The band is a combination of almost every successful rock star stereotype, but the group of BC boys asserts they were not assembled from some label-backed headhunter.

Most started out as a Kelowna “party-rock” band, touring house parties and other small acts, said lead guitarist Brandon Scott in a rare moment of sincerity.

Scott is the group’s comedian. The quirky, nerd-chic type who can pretty much get away with anything if for no other reason than what he can do when a guitar is put in his hands.

Bassist John Jeffrey - the pensive, passionate and painfully handsome type - joined the group five years after their modest start.

Jeff Innes, the lead singer could be the love child of Mick Jagger and Joni Mitchell. He closes his eyes and presses up on his tippy toes as he sings, eventually lifting one of his feet like the ground is just too hot to stand on. He’s scrawny with a strange attractiveness, but he can sing.

They can all sing - or at least scream out in near perfect pitch.

That’s one of the unique qualities of the young group: they harmonize like choir boys on top of the soft riffs and thick rhythms that make up their music.

It is what gets them compared to Crosby, Stills and Young on a regular basis and, along with the general atmosphere and sound of their tunes, it’s what makes their albums almost interchangeable with those of the Fleet Foxes.

And apart from the good music, any publicist couldn’t help but get worked up about all that hair.

Every single bandmate has hair past their ear lobes, except Scott who makes up with it in curls.

“Everyone asks us about the hair,” said Jeffrey.

“I don’t even wash it,” said Innes.

“I haven’t had a hair cut in a year,” said Scott, grinning.

“I used to cut my own hair all the time,” added Innes. “Who can afford a haircut?”

“My secret is just keep your head down and party on, man,” said Scott.

But hair could actually be the key to one of the band’s best kept secrets: how they got their name.

After playing the Dawson City Music Festival this year - during their first-ever trip to the territory - the group had a lot of explaining to do.
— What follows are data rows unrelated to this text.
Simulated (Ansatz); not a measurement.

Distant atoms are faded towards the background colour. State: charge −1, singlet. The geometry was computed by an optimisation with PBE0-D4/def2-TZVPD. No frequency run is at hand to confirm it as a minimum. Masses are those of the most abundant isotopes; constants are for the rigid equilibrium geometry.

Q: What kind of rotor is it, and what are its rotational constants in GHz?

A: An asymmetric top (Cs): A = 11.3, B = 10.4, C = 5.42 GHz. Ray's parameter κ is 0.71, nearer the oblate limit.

“We’re at our namesake,” said Innes sitting on the backstage steps, outside the Palace Grande. “I don’t think anyone should be upset because I would think that if a band thought that a territory sounded so cool as to use it as their career name, that’s kind of an honour. And I don’t mean, ‘Oh, you guys should feel honoured,’ but we think the name sounds cool.

“The idea behind the whole concept of the Yukon, like what people think of when they imagine the Yukon. It’s just this frontier territory. It’s just this really cool ambience to the name.”

Then the guys start listing bands with names that differ from their actual hometown.

“Kansas wasn’t from Kansas,” said Innes. (False: Kansas formed in Topeka, Kansas, in 1970.)

“Boston was though,” Scott adds. (True: Boston formed in Boston, Massachusetts, in 1975.)

But the story that first introduced them to the name, Yukon Blonde, is one shrouded in half-told stories and lies.

One features a candy bar with the namesake across its wrapper. Another, told into the microphone during the band’s Dawson performance by Scott, claims they share the name with, “the best weed you can find.”

But after dodging, ducking and diverting into random rants from various movies - most notably Scott and Innes’ horribly accented rendition of half of Spinal Tap - Innes finally retold a story that included their old bass player-turned tattoo artist, a witty, aging woman and a piece of grey hair.

“So here’s what it is,” said Innes. “Our old bass player, he used to haggle this manager all the time and call her Quicksilver and whatever. And then he found a grey hair on the table, or whatever, and he’s just like, ‘You can’t keep telling me you don’t have grey hair.” And she’s like, “I’m not grey, I’m Yukon blonde.” And I don’t know where she got that from, but it sounded so cool that we were just like, ‘We have to do it.’”

“And we had a really bad band name at the time,” said Scott. “It was Alpha Baby. So we were really desperate for a good something catchy.”

“Chicago’s not from Chicago,” Innes blurts out. (False: Chicago formed in Illinois’ largest city in 1967.)

Whether or not the grey-hair-story is actually true or not, the band says they are happier now to have come, and played, in the land they have named themselves after.

“I feel like I’ve earned it now,” said Scott.

And the name is not the only thing the group has left to “earn.”

On the precipice of a potentially very lucrative career, the band hopes the release of its next CD will break it internationally.

But their childlike, awkward demeanours raise questions, like whether or not they may be putting on boots too big for them.

“We definitely have a lot more earning to do,” said Scott. “I mean, we’ve only been to Europe once.”

But whether their boots are too big, or not, as they walked around the festival grounds of the Dawson City Music Festival, they looked like they fit the stereotypes they emulate, as their hair flows in the wind behind them and broods of female fans nip incessantly at their heels.